It’s coming up for four years now since Bob Torrance, that sage of the swing, passed away.

In a coaching world now peppered with hi-tech contraptions and gizmos, Torrance remained defiantly old school. His was a philosophy built on good technique, commitment and honest toil while his roll-up-the-sleeves approach was instinctive and favoured the naked eye.

Forget all those biomechanical analysis machines and fancy launch monitors, Torrance’s absorbing stare could penetrate its way through to the finest nuances and subtle intricacies of the swing just as effectively.

With that instantly recognisable, rasping growl, Torrance would deliver great pearls of golfing wisdom while, more often than not, wreathed in gently billowing plumes of fag reek.
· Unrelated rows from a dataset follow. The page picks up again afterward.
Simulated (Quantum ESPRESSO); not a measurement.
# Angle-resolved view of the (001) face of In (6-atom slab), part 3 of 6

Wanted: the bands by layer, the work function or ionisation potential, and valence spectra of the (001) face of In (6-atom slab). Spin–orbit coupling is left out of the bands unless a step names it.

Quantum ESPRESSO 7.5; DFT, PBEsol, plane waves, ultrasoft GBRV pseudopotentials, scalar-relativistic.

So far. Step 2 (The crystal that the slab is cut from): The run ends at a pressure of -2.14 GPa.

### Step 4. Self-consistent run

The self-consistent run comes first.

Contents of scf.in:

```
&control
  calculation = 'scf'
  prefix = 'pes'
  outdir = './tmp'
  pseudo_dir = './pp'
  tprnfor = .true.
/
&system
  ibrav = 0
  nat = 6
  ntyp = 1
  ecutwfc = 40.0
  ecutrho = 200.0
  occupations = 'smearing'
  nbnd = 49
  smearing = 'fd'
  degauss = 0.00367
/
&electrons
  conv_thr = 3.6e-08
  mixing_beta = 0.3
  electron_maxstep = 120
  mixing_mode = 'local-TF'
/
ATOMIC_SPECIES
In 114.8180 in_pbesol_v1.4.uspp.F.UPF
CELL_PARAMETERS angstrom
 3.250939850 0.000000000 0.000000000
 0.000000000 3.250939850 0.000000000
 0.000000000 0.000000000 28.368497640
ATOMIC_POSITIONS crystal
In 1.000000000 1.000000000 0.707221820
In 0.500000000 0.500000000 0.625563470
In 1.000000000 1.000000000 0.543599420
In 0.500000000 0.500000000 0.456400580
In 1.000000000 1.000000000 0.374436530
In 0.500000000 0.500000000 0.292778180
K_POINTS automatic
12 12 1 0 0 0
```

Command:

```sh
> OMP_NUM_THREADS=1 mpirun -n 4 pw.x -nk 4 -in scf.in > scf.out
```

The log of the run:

Sam, the former Ryder Cup captain, was Torrance’s only son but, in the extended family of golf, he had plenty of surrogate sons. In many ways, Padraig Harrington was the golden child.

The alliance began 20 years ago, in 1998, and blossomed as the Irishman went on to win two Open Championships and a US PGA Championship crown during a magical spell between 2007 and 2008. The hard-working Harrington was right up Torrance’s street and each man seemed to inspire the other.

Nothing lasts forever in this game, of course, but while the relationship came to an end in 2011, the influence of Torrance on Harrington endures.

“With Bob, I made a substantial change to my swing and that is never going to go away,” said Harrington during an expansive chin-wag the other day in which he covered more bases than a charity baseball marathon.

“Paul McGinley once said that I was one of the few players who made a distinguishable change in my golf swing. It physically changed, from the way I swung it pre-Bob to the way I swung it with him.

“Players will come and tell you they have changed something. But, if you looked at them swinging the golf club, you couldn’t tell the difference.

“With Bob, I made a substantial change and that is never going to go away. Every person I work with from now on, I still have the legacy of Bob Torrance in my golf swing. I also still relate a lot of my own coaching to him.

“When somebody says something to me, I find myself saying, ‘Bob used to teach this’. In terms of my golf swing, my base is Bob and everything is related to him. It is like how you learn a language. I think in Bob Torrance speak even if I am doing something different.

“Howard Bennett was my first coach, but he was more on the psychology and performance front and how you get around the golf course. But my first swing coach was Bob and I still think in his language, there’s no doubt about that.”

That language could often be, shall we say, colourful. Torrance would call a spade an effin’ spade but, like many golfers who were inspired and educated by Torrance’s all-embracing tutelage, the musings and sayings remain seared on the mind.

“Bob would say, ‘come on, we’ll go up to the salt mines’,” recalled Harrington. “That, of course, was going up to the practice range. To most people, going to the salt mines would be a miserable thing. There are a million sayings he’d come out with.

“There isn’t a day that goes by where there isn’t a Bob Torrance phrase or a story as we go around the golf course. His stories were so good. Someone should have written a book.”

Harrington is hoping he has a few more chapters to pen in his own golfing career. At 46, there is plenty of golfing life left in him.

“I’ll be playing golf somewhere,” he said with a peer into the future. “I like to play golf, I’m fascinated by it. Whether I can compete? Physically I can compete. I have struggled with my putting but it’s coming back. My chipping is as good or better than any of these guys. That only leaves a bit of the mental game.

“That has been poor. I’ve not been as strong mentally but there are many reasons for that. It could be experience and scar tissue but I’m getting through it. I feel like I can win where I am and it’s all about winning tournaments.

“I had a rough couple of years, two or three years ago. I had the putting yips and I was working so hard to just shoot a 72. I wouldn’t want to be doing that.

“I’ve seen guys get to the twilight of their career and they are out there trying too hard for no return. I don’t want to be that old codger where the young guys are looking at me thinking ‘will he ever take it easy and take a step back?’ Three years ago, I couldn’t keep that going. I’m in a good place now.”

Having essentially thrown his hat into the ring for the 2020 European Ryder Cup captaincy, Harrington is confident he’d do a good job even if that particular job is not for the faint-hearted.

“It’s not a pretty job and it’s not an easy job considering the fine line between success and failure,” he said. “There are reasons not to be a Ryder Cup captain, but there are more reasons to do it.”